The pan is sizzling and I can smell the hamburger frying in the pan. The wall fan is rattling as it pulls the smells and hopefully the grease out of the kitchen. Mom is standing in front of the stove stirring and staring at the wall in daze. I am fidgeting as I sit at the small wooden table. My words are tumbling out so fast. There is a story to tell and I must get is out before I lose it.
My mother turns slowing, saying just go write it down Jo. I need to finish dinner. Her voice is tired, a bit sad but I feel anger, frustration. Doesn’t she get it – I have to tell it. My words won’t go on paper. I am afraid of paper and pencils. The words come out all upside down and backwards. There are so many words I can’t write because I don’t know which letters go where. Is it a t or a d? Is it ie or ei? I know the story just not the paper and pencil story.

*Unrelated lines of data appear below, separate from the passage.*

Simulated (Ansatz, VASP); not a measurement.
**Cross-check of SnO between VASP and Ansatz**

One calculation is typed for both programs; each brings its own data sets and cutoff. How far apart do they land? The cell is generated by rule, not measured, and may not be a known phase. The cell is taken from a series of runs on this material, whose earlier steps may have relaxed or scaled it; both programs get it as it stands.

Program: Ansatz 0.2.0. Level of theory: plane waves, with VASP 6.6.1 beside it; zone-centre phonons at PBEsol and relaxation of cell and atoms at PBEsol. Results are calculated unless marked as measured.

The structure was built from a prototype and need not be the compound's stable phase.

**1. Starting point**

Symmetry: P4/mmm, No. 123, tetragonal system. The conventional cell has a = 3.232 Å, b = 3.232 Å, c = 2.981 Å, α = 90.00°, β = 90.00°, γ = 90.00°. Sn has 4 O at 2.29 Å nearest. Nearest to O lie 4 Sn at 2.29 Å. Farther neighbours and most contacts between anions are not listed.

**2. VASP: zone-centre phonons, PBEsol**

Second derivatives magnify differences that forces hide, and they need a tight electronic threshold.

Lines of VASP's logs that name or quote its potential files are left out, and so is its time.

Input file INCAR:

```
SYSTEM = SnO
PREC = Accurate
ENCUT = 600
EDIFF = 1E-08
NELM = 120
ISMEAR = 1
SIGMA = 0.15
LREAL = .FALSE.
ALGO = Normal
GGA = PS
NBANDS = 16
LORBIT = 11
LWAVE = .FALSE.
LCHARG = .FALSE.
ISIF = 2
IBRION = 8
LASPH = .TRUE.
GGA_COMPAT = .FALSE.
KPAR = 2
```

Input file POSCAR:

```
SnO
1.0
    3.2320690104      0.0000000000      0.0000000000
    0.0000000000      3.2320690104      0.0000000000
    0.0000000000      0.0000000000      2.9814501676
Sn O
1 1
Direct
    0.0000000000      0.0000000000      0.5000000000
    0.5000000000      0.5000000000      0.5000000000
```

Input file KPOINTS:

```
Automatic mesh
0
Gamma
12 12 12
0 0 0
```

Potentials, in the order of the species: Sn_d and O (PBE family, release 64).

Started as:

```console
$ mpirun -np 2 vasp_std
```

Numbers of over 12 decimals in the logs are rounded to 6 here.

This is me at age 8 or 9. I walked away from that kitchen scene many times thinking I can’t do it. I walked away in my child’s mind thinking she doesn’t think I can be a writer. She doesn’t think I am smart enough.
In fact, her words were saying – go write you have good ideas. I just couldn’t hear it through her body language, her voice tone and my own learning issues. She was tired with little time on her hands. A single mother raising three kids. I was afraid with a learning disability struggling to make sense of the words on the page. I had mastered the reading of letters but not the writing of them. (In fact some letters still like to jump places when I am writing today.)
It was the tone and body that I read in those days. They spoke louder than her words. I thought about this yesterday as I sat in the back of a classroom making books with kids. Everyone was tired. It was a long week and behaviors were not good. It was so easy to give the students message we did not want to give them. The words we were saying were positive but the tone, the body language we used on this late Friday afternoon was saying something different. The kids also had that tone of a to short temper and the hip that juts out to the side as they said they were going to the circle or they were cleaning up.
It is not only our spoken words that give us a messages. I think about it now when I am tired and a bit grumpy – what message is my body giving these students, what messages are they getting for a very tired parent at home?
Teaching and parenting are both hard work. It is not always clear what messages we are sending and how they are being received.